TV News Consumption by Vote (percent)
Source: Itanes 2008.
As shown in Table 1, 50.9 percent of those who watch Canale5 (the major Mediaset channel) vote for Berlusconi’s party (Popolo della libertà, PDL), while only 10.1 percent vote for the major competing party (Partito democratico, PD). On the opposite side, 44.4 percent of those who watch Rai3 (the traditional leftist Rai channel) vote for Partito democratico (Pd), while only 9.1 percent vote for Popolo della libertà (PDL). These data confirm results from previous studies (Itanes 2001, 2006) and suggest high level of political parallelism in the Italian public sphere. This does not facilitate the existence of a common field of interests and values; instead, it pushes toward the polarization of political options and affiliations that have made Berlusconi’s victories possible. In this context, the news media don’t play that function of social integration that could foster necessary negotiations and agreements. They don’t foster the kind of common knowledge and opinions that could make possible a more integrated, more dynamic society open to change.
Mass media and audience fragmentation will increase political polarization particularly in countries where involvement in the public good has been traditionally lower, such as Italy, other Mediterranean countries, and Central and Eastern Europe (Hallin and Mancini 2004), where the government is not able to provide the various resources, services, and policies that make citizens feel part of a community that takes care of them, and where essential rights are not universally ensured and the rules of the democratic game are adapted to different circumstances and actors (Mungiu Pippidi 2010). Media fragmentation may have different consequences in countries where the idea of common good, a common “house,” is stronger. For decades, the mass media in Northern European countries were politically defined as the news media were during the first years of journalism everywhere (Hadenius 1983; Sollinge 1999). Also, along with press subsidies, the sense of belonging to the national community was high because of welfare state policies and other interventions that established and reinforced the sense of common belonging.
Media fragmentation in traditionally homogeneous countries may increase polarization, too. This is what Iyengar and Hahan (2009: 20) observe about the United States: “It is no mere coincidence that the trend toward a more divided electorate has occurred simultaneously with the revolution in information technology. Forty years ago, the great majority of Americans got their daily news from one of three network newscasts. These newscasts offered a homogeneous and generic ‘point–counterpoint’ perspective on the news, thus ensuring that exposure to the news was a common experience. … Given this dramatic increase in the number of available news outlets, it is not surprising that media choices increasingly reflect partisan considerations.”

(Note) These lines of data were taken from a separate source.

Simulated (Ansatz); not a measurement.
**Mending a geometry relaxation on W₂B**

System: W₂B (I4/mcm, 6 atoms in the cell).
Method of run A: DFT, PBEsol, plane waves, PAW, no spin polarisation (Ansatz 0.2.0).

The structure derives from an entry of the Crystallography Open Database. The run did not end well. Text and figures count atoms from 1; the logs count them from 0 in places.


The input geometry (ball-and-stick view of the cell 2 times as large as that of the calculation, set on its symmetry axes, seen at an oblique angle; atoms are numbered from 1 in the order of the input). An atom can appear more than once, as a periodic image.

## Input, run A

Baum and Groeling had convincingly demonstrated the increased polarization of American political opinions following the development of the online media environment: “Regardless of their normative implications, our findings offer a striking validation for those who complain about one-sided coverage of politics in the so-called blogosphere. Daily Kos on the left and Free Republic and Fox News on the right demonstrate clear and strong preferences for news stories that benefit the party most closely associated with their own ideological orientations” (Baum and Groeling 2008: 359). They write, “For instance, a 2006 survey on media consumption (Pew Center 2006) reported the percentages of self-reported ‘regular’ users of 21 news genres and outlets who indicated that they prefer news ‘from sources that share [their] political point of view’ to ‘sources that don’t have a particular point of view’” (Baum and Groeling 2008: 360).
The situation of “abundance” in the contemporary mass media threatens the existence of a common place to meet and debate contrasting views. This common place is replaced by partisan outlets whose main goal is to reinforce already existing opinions and to serve as organization tools. “Group polarization” or “blogs polarization” seem to be the emerging tendency while information “cascades,” that is, the continuous flow of information that may derive from an uncontrolled source (Sunstein 2007), further increase social and political polarization and complexity.
Party Systems and New Forms of Participation
Media outlets may progressively substitute political parties and other traditional organizations of political socialization; they may join the already existing ones and/or give space to new forms of social aggregations. At the time of the mass audience, it was clear that news media were replacing political parties as the main sources of information and instruments of political socialization. Now the situation is different: the news media outlets are becoming political actors. Different media outlets and single media figures (anchormen, TV stars) enter the field of politics with either their own organizations or with an organization that they construct thanks to the Internet.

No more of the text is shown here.